Volunteer Terry Mayes said, "As a long-time landowner and outdoorsman in this state, I appreciate Senator Johnson's approach. He's done the important work of making sure that stakeholders and others directly affected by this bill understand the accurate facts about wilderness and has listened to their thoughts before moving forward. He's looking at the long-term, big picture for our wonderful prairie heritage."
The Tony Dean Cheyenne River Valley Conservation Act of 2010 will designate nearly 50,000 acres of wilderness in the Indian Creek, Red Shirt and Chalk Hills areas. Wilderness designation will ensure that these areas remain the great haven they are for hunting, hiking, horseback riding, camping, rock collecting and birding. The legislation will also allow for the continuation of grazing where it exists now.
“Over 70 percent of West River voters support more wilderness designation for South Dakota, including sportsmen, horseback riders, ORV riders and rock collectors,” said Chris Hesla, executive director of the South Dakota Wildlife Federation, noting an independent Moore Information survey conducted in January. “This broad local support shows that people from all walks of life appreciate having some of our prairie stay just as it is.”

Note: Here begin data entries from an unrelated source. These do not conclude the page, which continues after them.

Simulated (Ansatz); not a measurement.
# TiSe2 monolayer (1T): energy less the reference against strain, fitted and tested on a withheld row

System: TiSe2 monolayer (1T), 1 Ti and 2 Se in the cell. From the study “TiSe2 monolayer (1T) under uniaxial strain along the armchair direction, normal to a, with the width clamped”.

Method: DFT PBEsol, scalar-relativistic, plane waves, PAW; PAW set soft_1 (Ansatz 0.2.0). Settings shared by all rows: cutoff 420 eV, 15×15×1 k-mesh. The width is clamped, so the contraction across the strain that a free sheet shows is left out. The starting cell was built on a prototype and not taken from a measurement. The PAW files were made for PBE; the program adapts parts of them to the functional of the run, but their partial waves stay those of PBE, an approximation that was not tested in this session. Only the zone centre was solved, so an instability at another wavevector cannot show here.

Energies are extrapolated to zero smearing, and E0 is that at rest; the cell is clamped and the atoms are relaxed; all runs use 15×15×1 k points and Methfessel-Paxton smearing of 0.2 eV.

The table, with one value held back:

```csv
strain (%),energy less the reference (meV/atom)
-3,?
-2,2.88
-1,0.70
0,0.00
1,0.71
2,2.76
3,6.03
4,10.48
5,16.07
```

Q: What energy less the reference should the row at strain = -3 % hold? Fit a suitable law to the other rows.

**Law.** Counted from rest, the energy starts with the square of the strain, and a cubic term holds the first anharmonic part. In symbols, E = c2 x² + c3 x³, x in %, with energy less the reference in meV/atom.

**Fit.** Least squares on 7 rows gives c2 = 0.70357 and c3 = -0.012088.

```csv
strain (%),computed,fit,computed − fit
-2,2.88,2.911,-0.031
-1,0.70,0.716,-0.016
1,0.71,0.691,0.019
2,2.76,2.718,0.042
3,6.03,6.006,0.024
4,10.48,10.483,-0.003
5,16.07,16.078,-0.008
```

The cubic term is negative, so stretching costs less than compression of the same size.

“We are proud this will be first national grassland wilderness in the country,” said Cheryl Warren, coordinator of the South Dakota Wild Grassland Coalition. “We applaud Senator Johnson for his vision and work to protect these unique landscapes for future generations to experience, not just to hear of as a memory.”
Safeguarding the cultural heritage of the land is a concern of the Oglala Sioux Tribe, whose tribal council passed a unanimous resolution last year supporting the grasslands proposal. “The Buffalo Gap National Grassland is culturally and historically important to our people. Our prairie habitat is dwindling, and protecting some of this land is essential to the cultural continuity of the tribal people of the Great Plains,” said Birgil Kills Straight, executive director of the Oglala Sioux Parks and Recreation Authority.
“Ranchers like us appreciate that this bill will allow established grazing traditions to continue,” said Paul Jensen, operator of Jensen Ranch in Wasta. “Folks should know that existing grazing is in no way curtailed by wilderness designation.”
Sportsmen also spoke in strong support of the wilderness legislation. “Hunters and anglers know that some of the finest outdoor experiences occur in the wild, away from roads and the roar of engines,” said Jerry Schlekeway, president of the South Dakota Division of the Izaak Walton League. “Senator Johnson’s bill will guarantee that future sportsmen will have the same opportunities we have had, to enjoy traditional fair-chase hunting in undisturbed backcountry.
“This bill is the culmination of years of working to educate the public and stakeholders about wilderness, provide accurate information and overcome common myths and misinformation,” said Mayes. “Senator Johnson is doing the right thing for South Dakota by protecting these lands. He has introduced a bill that will truly be a legacy for the state of South Dakota.”
“We certainly hope the entire South Dakota delegation helps move this historic bill through Congress and to the president’s desk this year,” added Warren.